Is Progressive Christianity more white than Christian?
This article refers to the category of “Progressive Christianity” and is not meant to be directed at those who self-identify as progressive, progressive United Methodist, or other. Labels are often dangerous things, specifically when applied to others — and worse when it is self-applied. This is only for the current brand of “Progressive Christianity.”
There is a discussion currently going, via various posts and statements, on the Progressive Methodist forum involving the evolving and ever revolving system of beliefs know simply as “progressive Christianity.” Many are starting to see that while progressive Christians are “progressive” in one sense, it is becoming difficult to see them as Christian at least in the orthodox sense. It has nothing, at all, to do with how one views the LGBT issue or if one takes Scripture seriously as Christians have done for centuries. Rather, it has to do with the denial of historic Christian doctrines and a resurgence of American Christian imperialism.

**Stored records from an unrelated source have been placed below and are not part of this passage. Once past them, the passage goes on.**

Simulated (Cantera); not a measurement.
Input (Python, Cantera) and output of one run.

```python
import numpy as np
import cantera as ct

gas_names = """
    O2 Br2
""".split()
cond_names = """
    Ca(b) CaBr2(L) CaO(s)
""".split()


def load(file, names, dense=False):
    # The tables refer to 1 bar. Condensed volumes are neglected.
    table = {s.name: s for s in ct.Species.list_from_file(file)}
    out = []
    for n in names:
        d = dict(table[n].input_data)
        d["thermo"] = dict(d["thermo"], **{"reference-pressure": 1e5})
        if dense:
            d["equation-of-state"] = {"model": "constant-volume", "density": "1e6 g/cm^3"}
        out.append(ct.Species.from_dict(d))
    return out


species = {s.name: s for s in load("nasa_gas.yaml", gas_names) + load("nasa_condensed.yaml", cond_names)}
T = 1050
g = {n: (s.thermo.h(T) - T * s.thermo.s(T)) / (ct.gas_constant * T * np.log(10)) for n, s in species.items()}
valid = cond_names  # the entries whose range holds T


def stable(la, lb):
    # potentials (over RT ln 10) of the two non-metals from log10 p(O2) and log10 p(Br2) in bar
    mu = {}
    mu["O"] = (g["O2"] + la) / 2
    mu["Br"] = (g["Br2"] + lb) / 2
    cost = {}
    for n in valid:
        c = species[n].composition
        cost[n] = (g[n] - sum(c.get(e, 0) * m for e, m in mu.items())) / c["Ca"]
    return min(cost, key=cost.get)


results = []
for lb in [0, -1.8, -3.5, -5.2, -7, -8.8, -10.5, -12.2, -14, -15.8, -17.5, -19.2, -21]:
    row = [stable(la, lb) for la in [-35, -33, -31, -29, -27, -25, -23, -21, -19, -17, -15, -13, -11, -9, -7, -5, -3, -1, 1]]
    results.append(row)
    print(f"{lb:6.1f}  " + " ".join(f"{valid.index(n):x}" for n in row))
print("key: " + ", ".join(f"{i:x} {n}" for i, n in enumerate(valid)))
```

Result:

Case in point, is Roger Wolsey’s continued statements on the dogma of the “progressive ‘Christian.'” This commandments are rather simple,
- is an approach to the Christian faith that is influenced by post-liberalism and postmodernism and: proclaims Jesus of Nazareth as Christ, Savior, and Lord; emphasizes the Way and teachings of Jesus, not merely His person;
- emphasizes God’s immanence not merely God’s transcendence; leans toward panentheism rather than supernatural theism;
- emphasizes salvation here and now instead of primarily in heaven later; emphasizes being saved for robust, abundant/eternal life over being saved from hell;
- emphasizes the social/communal aspects of salvation instead of merely the personal;
- stresses social justice as integral to Christian discipleship;
- takes the Bible seriously but not necessarily literally, embracing a more interpretive, metaphorical understanding;
- emphasizes orthopraxy instead of orthodoxy (right actions over right beliefs); embraces reason as well as paradox and mystery — instead of blind allegiance to rigid doctrines and dogmas;
- does not consider homosexuality to be sinful;
- and does not claim that Christianity is the only valid or viable way to connect to God (is non-exclusive).
Take the first bullet. What Roger is really saying is that Progressive Christianity is a white male, post-European enlightenment, movement based only on European and American views. While historic Christian comes from Africa, Semitic peoples, and oppressed peoples of the Roman Empire, “progressive Christianity” evolved out of the leisurely pursuit afforded to European and American intellectuals, a leisure afforded because of the continued existence of an oppressed class. Indeed, liberalism can be seen as a racist system. This doesn’t mean liberals are racist, any more than it means that conservatives are free of racism because the free market is itself neutral. Rather, liberalism as a whole (of which the two big modern American political parties are descendents) is a system inherently racist (warning, pdf). If we add to this the role of imperialist social justice (as opposed to Wesley’s social holiness), we come closer to the real image of progressive Christianity (see the point about social justice). To create a Christianity based on liberalism and imperialism is simply, evil. This alone should tell Christians to avoid progressive Christianity.
If we were to examine “progressive Christianity” from a Marxist lens, I wonder if we could not see the new system as the new bourgeoisie, the ruling class who are supported off the backs of the working class. After all, people like Roger (a UMC campus minister), live off dollars raised by working peoples. At the very least, we can see in the first statement an Euro/Americentric understanding of Christianity. Rather than arguing over whether or not Rome or Constantinople is the new Holy City, “progressive Christianity” has decided that the Holy City is in European and American academia (as long as it is progressive).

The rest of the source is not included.